People can like multiple languages. Especially different languages for doing different things. Doesn't even have to be that constrained for some to arrive at Java. As-is, Java has wonderful IDEs, nice performance, trivial memory management, acceptable syntax, is portable, quite simple (both in terms of language complexity and usage, even if at the cost of verbosity), is OOP enough (if you're into that kind of thing), and will have libraries when you need them. Which is plenty for at least the things I do.

[0]: http://openjdk.java.net/jeps/401

[1]: http://openjdk.java.net/jeps/218


>It's more like starting paragraphs with ">" here.

It's a full word, not a single letter operator. Its uses add up to noise pretty fast.

>Java likes putting context locally

How much 'non-local' would a bunch of declarations become if you factor out a common modifier and hoist it just a few lines above them? is your screen real estate situation really that desperate you can't afford a single new line?

>Except it doesn't. I literally just don't look at it if I don't care.

I have a feeling we won't reach a productive understanding about this, you don't seem to realize that I'm not talking about conscious control. Your brain have an amazing ability to filter out conversations, you can talk to your friend in the middle of a 10000-person company and still be heard loud and clear. Even with this capability, do you like your conversations to always be in the middle of 10000-person groups or in quiet cafés?

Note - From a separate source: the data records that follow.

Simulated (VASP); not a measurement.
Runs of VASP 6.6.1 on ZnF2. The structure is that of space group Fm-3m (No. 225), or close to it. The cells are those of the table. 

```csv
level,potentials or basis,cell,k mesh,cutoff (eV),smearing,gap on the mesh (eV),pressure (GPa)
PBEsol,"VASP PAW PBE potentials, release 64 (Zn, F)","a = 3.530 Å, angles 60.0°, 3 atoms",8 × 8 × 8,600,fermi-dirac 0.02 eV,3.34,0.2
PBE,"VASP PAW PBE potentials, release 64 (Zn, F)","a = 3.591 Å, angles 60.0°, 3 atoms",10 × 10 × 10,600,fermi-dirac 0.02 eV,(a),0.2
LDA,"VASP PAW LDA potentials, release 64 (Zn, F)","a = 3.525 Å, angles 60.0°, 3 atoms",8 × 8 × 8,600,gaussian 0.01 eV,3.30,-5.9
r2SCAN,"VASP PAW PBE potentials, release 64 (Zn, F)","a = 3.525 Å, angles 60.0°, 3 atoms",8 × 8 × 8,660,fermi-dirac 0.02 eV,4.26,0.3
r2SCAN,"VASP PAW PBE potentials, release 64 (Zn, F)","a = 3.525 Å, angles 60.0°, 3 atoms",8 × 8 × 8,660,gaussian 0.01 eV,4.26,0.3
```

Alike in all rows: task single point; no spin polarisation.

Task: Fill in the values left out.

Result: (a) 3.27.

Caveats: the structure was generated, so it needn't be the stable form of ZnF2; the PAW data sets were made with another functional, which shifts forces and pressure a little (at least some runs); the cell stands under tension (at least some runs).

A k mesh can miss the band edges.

>unlike your username being repeated, it's actual information, a different value for each line

By this argument why write functions then or generics or really any abstraction at all? Every function invocation or generic instantiation is unique and contains novel information, so why not write the whole thing each time for extra readability?

If there is no value in factoring out the repeated boilerplate that doesn't change much why aren't we all itching software ALU-control-signal by ALU-control-signal?

>Not quite "currently" as of Primitive Objects

I'm indeed aware of that, that's why I said 'currently' meaning the current stable release. This won't break my scheme too because those are full-blown objects that are part of the usual class hierarchy and could be manipulated as such, so they are covered by the generic_for_object version. There is another separate proposal to make the boxing of primitives use primitive objects so as to make it as performant as naked primitives and fix the 25-years-old stupid rookie mistake in the language design. This still wouldn't make HashMap<float, bool> legal, it would just make the boxed version more performant. Basically, you would still be left with a small ugly hole in the language where special-cases are introduced just for fun. Because severing the type system into primitives and classes at the language level was never a good idea.

>An existing, pre-generics library has "void setProperties(HashMap map);". You want to pass a "HashMap<String,String>" to it. So you do, and it works

The autogen solution isn't contradicting the boxing approach, if you absolutely need to use this function, just declare your HashMap to be of <Integer, Integer> instead of <int, int>. The advantage is that you don't need to most of the time, the generated class would still be there for you when you need the performance and have modern libraries to match.

>People can like multiple languages. Especially different languages for doing different things.

Sure thing, but Java is out-designed by nearly every serious language made after 2000, and most languages made after 1980. Even its niche is overflowing with superior competitors, so I don't understand why you would like it when everything good minus everything bad in it is offered by languages that fill its exact niche.

>nice performance, trivial memory management [...], is portable,

That's the praises of the JVM being sung here, not java the language.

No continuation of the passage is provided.